Wednesday, 13 February 2013

Practice makes perfect

...and if you don't practice, you'll suck. Yeah that was me yesterday morning at my private lesson. I had a busy week last week and got in only one hour of skating between my previous private lesson and yesterday. Definitely was not enough.

First half of the program is definitely doable and can be on time. I just need to practice a whole lot more to make it consistent and nice. The second half however, is a totally different matter. I currently end about maybe 10 seconds (?) after the music ends. My last element is a spin (hopefully it will be a sit spin, still working on that), then ending pose. I hadn't even started on the spin when the music ended! I'll have to practice much more and it will definitely speed up a bit, but I have a feeling that it'll just not be enough, and we might have to take something out.

We also spent some time going over my spins (just a one foot spin). My spins still travel a lot most of the time. Coach J told me to hold the entrance LFO edge for a lot longer (I've actually seen this on an iCoach/MySk8Coach video too!), and apparently, I managed to get one or two really good and centered spins! But it's really difficult for me and I promptly lost it again...

Oh there's just still so much to practice, but not enough time to practice because I don't manage to get up early enough to go to the rink. (This seems to be a recurring theme and getting old...) I'm still very far from practice makes perfect!
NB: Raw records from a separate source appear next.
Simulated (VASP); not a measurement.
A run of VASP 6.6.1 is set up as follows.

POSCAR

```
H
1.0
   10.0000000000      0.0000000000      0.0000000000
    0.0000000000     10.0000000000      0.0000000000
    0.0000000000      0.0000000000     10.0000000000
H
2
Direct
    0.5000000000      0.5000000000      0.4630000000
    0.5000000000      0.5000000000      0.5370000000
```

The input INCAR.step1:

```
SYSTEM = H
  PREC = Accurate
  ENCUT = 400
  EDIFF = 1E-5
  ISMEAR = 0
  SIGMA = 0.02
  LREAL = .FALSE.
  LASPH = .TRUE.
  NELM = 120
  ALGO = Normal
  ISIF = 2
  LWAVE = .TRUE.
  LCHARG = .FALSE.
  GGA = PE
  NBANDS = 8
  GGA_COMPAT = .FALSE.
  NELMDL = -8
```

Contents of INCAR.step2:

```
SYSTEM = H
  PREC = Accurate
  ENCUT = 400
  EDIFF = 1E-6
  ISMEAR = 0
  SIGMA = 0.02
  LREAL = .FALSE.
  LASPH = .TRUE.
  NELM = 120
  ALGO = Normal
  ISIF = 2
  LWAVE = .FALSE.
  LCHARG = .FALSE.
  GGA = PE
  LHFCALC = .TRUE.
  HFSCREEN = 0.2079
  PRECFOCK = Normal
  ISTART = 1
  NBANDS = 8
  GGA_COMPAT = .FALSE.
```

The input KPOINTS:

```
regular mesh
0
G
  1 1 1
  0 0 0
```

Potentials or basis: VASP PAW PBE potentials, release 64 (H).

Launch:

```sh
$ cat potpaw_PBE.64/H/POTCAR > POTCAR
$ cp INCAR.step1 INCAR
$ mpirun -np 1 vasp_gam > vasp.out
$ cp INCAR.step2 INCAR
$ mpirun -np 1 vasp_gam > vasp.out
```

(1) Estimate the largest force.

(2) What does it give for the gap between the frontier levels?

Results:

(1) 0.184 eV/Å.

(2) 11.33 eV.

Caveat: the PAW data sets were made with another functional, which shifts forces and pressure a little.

Wednesday, 6 February 2013

Learning from a program

When I first started out doing a program, or even back when I was just thinking about it, I thought that doing a program involved piecing the elements you already know together and skate them to music expressively. That's all. I didn't realize that having a new program actually forces me to find out what I cannot do and pushes the limits of what I can do, learning new things with every step.

From the very first element of my choreography, the opening pose, my abilities were tested. An opening pose requiring good turnout that I do not possess, going into a forward and backward "pivot" required a lot of practice. Then there was the toe-push/pivot after a 3-turn into another 3-turn, at speed. I fell a lot the first few practices. At speed was another problem. Sure, I can skate laps around the rink and do crossovers pretty fast, but to do three-turns and mohawks and other what-nots at speed is frightening.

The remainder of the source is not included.